This world, this country and this borough face a climate and air quality emergency.
It’s not a problem. It’s not an issue. It’s an emergency. A 999, blue lights flashing, sirens blaring emergency. Which is why we need to act now.
Newham, despite having the lowest car ownership figures in London, has the largest number of deaths attributable to poor air quality with seven out of every 100 deaths every year linked to dirty air. That’s 96 people dying in Newham each year - the worst figure in England. We cannot allow this to continue.
Today Newham Council has reinstated an access restriction pilot scheme at Browning Bridge, Manor Park, to close a major “rat-run” through the borough. This follows a pause to address the fact that some residents living to the north of the bridge weren’t properly updated.
It’s clear that the Council didn’t get everything right in the initial discussions with residents, and having reviewed concerns, has adjusted the scheme. Our calculations, based on robust evidence, show the adjustment will have little detrimental effect on the desired improvements to air quality and road safety.
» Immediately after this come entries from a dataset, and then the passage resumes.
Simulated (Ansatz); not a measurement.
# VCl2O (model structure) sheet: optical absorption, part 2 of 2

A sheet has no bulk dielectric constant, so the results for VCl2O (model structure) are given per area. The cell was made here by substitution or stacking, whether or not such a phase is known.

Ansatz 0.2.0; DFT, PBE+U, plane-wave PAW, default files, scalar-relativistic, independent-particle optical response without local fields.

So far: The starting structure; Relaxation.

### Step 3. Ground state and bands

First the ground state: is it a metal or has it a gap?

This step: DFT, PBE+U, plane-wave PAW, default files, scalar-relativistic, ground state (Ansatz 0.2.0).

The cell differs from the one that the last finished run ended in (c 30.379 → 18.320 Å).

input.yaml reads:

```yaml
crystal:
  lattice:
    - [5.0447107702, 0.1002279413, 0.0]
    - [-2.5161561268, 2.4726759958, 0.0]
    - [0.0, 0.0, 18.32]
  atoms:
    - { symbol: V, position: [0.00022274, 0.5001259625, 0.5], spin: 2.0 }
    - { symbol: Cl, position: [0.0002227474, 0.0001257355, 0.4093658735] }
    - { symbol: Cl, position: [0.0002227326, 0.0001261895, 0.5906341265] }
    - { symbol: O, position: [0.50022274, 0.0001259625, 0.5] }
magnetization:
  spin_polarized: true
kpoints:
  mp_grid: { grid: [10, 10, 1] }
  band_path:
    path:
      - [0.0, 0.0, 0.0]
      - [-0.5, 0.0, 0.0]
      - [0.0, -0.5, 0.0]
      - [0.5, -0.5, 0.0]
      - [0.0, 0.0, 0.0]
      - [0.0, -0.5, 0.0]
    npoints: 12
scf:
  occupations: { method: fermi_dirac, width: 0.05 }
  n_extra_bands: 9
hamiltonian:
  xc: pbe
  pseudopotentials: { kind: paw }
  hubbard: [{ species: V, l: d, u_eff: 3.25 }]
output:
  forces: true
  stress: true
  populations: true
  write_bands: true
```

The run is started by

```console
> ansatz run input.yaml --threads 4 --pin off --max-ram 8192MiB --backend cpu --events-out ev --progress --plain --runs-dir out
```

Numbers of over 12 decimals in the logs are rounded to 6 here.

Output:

We know the Browning Bridge “rat-run” contributes to some 3,600 vehicles driving through residential roads in a 12-hour period as drivers take a short cut from Romford Road to High Street North. And guess what? 80% of these drivers don’t even live in the local area.
The Browning Bridge pilot is part of a series of projects to support the shift towards sustainable transport and active travel.
As we improve our sustainable transport infra-structure we will continue to make it tougher for car drivers to use our residential streets as a convenience to shave minutes from journey times.
We’ll continue listening to residents, involving them in these important conversations, but with the climate emergency facing our planet, we can’t shrink from the responsibility to act to save the planet and humanity.